Ben Grosscup, "The Vote Fallacy"

"The Vote Fallacy:

Strategically Advancing Radical Politics in the 2004
Elections"

Ben Grosscup

While election seasons are widely seen as times when the polity
practices politics, this is an illusion; electoralism that accepts the
premises of representative democracy is conceptually distinct and
incompatible with practicing true politics. Politics involves public
debate on the issues of a self-manging political community that leads to
social policy. Voting is no political act in that it has nothing to do
with this. Rather, it is a highly personal act, which indicates the
isolated location of the citizen in representative democracy. The class
of bureaucrats who legislate social policy systematically exclude the
majority of the population from substantive political participation
through varied means: 1) making politics a professional endeavor 2)
carefully choosing what kinds of people can occupy such professions
through the the two-party-system and the mass media and 3) directly
disenfranchising targeted groups who are expected to vote the wrong way.
Insofar as citizens choose to vote in the national election, they are
making a private and politically ineffectual choice between the
bewildering threat of Bush and no positive alternative. Such
vote-centric politics have mystified and colonized the progressive
political imagination, oftentimes making its advocates actively
complicit in their own political isolation by allying themselves with
forces that uphold the status-quo.

On the surface of political life today, a festering polarization between
the neo-conservative nexus of national security and regressive
anti-secularism on one side and an angry and incoherent backlash against
it is crucially feeding into the illusion that voting is politics.
Majority opinion on the U.S. political left has become transfixed on
their correct assessment that the Bush administration presents an
unprecedented threat to constitutional limits on state and corporate
power. This has allowed the hyper-immediate task of defeating Bush in
the electoral arena supplant political vision and a clear-headed radical
analysis of power. With revived urgency, the left's primary political
strategy is turning back to an emphasis on the conventional mechanics of
political participation in representative democracy: voting, mobilizing
others to vote, and even making new parties to vote for at the national
level. Frequently, liberal pundits argue that voting exemplifies the
moral duty of responsible citizenship, and that it is the key, or at
least a good first step, to renewing democracy.
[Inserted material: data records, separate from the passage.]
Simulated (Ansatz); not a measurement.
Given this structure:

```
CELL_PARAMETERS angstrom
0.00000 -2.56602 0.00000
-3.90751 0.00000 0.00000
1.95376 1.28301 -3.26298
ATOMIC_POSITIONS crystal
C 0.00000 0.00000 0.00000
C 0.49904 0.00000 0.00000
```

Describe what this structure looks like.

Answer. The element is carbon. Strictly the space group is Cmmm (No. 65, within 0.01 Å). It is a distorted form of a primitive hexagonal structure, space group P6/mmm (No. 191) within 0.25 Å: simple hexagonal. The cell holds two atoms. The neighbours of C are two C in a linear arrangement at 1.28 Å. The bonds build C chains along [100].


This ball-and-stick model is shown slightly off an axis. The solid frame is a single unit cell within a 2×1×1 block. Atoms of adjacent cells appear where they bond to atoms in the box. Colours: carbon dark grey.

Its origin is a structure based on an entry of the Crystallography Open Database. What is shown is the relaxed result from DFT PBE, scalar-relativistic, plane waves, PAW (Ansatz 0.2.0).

This approach mystifies what is at stake in this election. Issues like
the war in Iraq, and the globalization of capitalism are not at stake,
because these things will continue no matter who occupies the
presidency. This reality becomes no clearer when the biggest U.S.
anti-war organization, United for Peace and Justice, initiates a
get-out-the vote campaign, with the slogan, “Vote — Your Future is at
Stake.” On the other hand, so-called “democracy” (i.e. representative
democracy) is at stake, but not in the sense of the oft-lamented
widespread reality of not voting. What's at stake is that right-wing
scare-tactics at the grass-roots and legal maneuvers at the state level
are undermining the taken-for-granted notion that all people are allowed
to vote and that every vote is even counted. (For an excellent rundown
of current disenfranchisement efforts see

”Bullies at the Voting Booth" by Anne-Marie Cusac.) By shifting the
focus from the structural operations of the state and capitalism to the
individual choice of voters, the left diverts attention from the causes
of the War In Iraq and the rotting away of the voting system. This
admits defeat; all that could be worse would be active campaigning for
the Democratic opposition.

Inasmuch as a pragmatic dimension must be part of any visionary
politics, the most immediate problem for so-called democracy in this
election is not low voter turnout, which emerges from the accurate and
widely held perception that voting is politically inconsequential.
Rather, it is that the Bush administration is replacing republican forms
of government with even more dangerously authoritarian and even
quasi-fascistic forms of statecraft. Thus the pragmatic thing to do is
not to get votes for the Democratic opposition, but to stop the rotting
away of old taken-for-granted channels of republican political
participation. That means constraining the political space that
unaccountable and non-transparent vote-machine corporations occupy. It
means confronting right-wing thugs who intimidate people of color at
polling stations. With the combined efforts of these companies, the
prison/court system, which legally disenfranchises people of color
disproportionately, state election boards that arbitrarily remove people
of color from the voter roles, and local organizations that intimidate
vulnerable populations from voting, the neo-cons threaten to steal the
election again. By fooling people with the idea that their vote gives
them power, the left's vote-centric approach actually fails at the
laudable aim of removing the special threat Bush poses.

Those that count the votes, those who control the means of communication
to tell us what the votes mean, and those who justify their political
power on grounds of the voting system's supposed legitimacy have power.
While what we do concerning the voting booth is for each of us to decide
personally, our collective political task is to contest them for this
power, and to re-organize it along egalitarian lines. Radical political
practice must broaden its critique beyond Bush and affirm a vision of
the social good: a direct democracy founded on principles of solidarity
economics, ecology, and non-hierarchy.